And in 2013, new legislation (the Ley General del Servicio Profesional Docente) (Congreso General de los Estados Unidos Mexicanos, 2013[15]) reformed the procedures for entering the teaching profession in Mexico, putting in place new selection examinations. These reforms removed the automatic right of those having successfully graduated from normal schools to enter the teaching profession and allowed any bachelor’s graduate to sit the new entry exams (Medrano, Ángeles Méndez and Morales Hernández, 2017, p. 21[16]).
In the academic year 2016-17, there were 276 public normal schools in Mexico, enrolling almost 84 000 students2, the majority in face-to-face bachelor’s programmes training pre-primary, primary and secondary school teachers. Around 2% of enrolment in public normal schools was in distance programmes and around 3 000 students (4% of total enrolment) were in postgraduate programmes. In the private sector, there were 176 schools enrolling over 14 000 students, meaning roughly 15% of total enrolment in normal education in Mexico was in the private sector (Table 2.2, Table 2.5). Many normal schools are small, particularly in the private sector. More than four out five private normal schools - and a quarter of their public counterparts - enrol fewer than 150 students. In 2015-16, only 14 normal schools in the whole country (13 of them public) enrolled more than 950 students (Medrano, Ángeles Méndez and Morales Hernández, 2017, p. 39[16]).

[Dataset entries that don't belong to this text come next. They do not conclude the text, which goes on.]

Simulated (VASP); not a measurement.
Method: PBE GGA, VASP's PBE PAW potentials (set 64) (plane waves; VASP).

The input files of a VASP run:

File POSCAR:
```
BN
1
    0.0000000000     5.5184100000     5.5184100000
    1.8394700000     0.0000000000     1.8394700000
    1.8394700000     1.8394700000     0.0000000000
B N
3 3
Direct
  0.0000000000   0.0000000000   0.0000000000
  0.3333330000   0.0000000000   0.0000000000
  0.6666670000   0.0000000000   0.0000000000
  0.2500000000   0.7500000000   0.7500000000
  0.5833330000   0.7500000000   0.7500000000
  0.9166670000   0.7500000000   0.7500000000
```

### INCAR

Successive governments in Mexico have acknowledged both the crucial importance of high quality teacher training for the whole education system and the significant challenges faced by the system of normal schools. Taking into account discussions with representatives of normal schools and the DGESPE, along with available documentary evidence, the sections below provide a brief review of the strengths and weaknesses of the normal schools in Mexico, examining governance, funding, staffing, equity, quality and innovation. We focus here exclusively on public normal schools, given the role of government in funding and steering these institutions, although many of the points raised are likely to be relevant to the private sector.
6.3.2. Strengths and challenges
1. Governance
Public normal schools nominally fall under the responsibility of the state. However, in contrast to other types of public institution under state responsibility, normal schools have very limited autonomy in their day-to-day activities.
Most notably, both the structure and content of programmes are specified centrally for the whole country by the Directorate-General for higher education for educational professionals (DGESPE), with individual schools then responsible for delivering these standardised programmes. Standardised curricula exist for the different bachelor’s programmes offered (pre-primary education, primary education, secondary, physical education, special education etc.). Pay and conditions for staff are also established centrally. As discussed below, the states and the Federation share responsibility for funding public normal schools. The creation of new programmes in normal schools is subject to approval by state education authorities, who must subsequently register approved programmes with the DGESPE in Mexico City.
The logic for regulating curricula centrally is that normal schools are responsible for preparing teachers to deliver school-level education, which has been increasingly standardised for the whole country. As such, a close articulation between the system of normal education and the system of school education is needed. This was indeed why normal education remained the responsibility of the SEP departments for school education until just over a decade ago. However, analysts have noted that even when normal schools were grouped with school education, reform of curricula in normal schools was not well coordinated with (planned) reforms of the school curriculum, leading to substantial misalignment in content and approaches over time (Medrano, Ángeles Méndez and Morales Hernández, 2017, p. 28[16]). Moreover, even when centralised normal school curricula are updated, there is a risk that they are too prescriptive, leaving insufficient freedom to individual schools and academic staff to adapt their programmes to local needs or exploit the specific expertise of individual staff members.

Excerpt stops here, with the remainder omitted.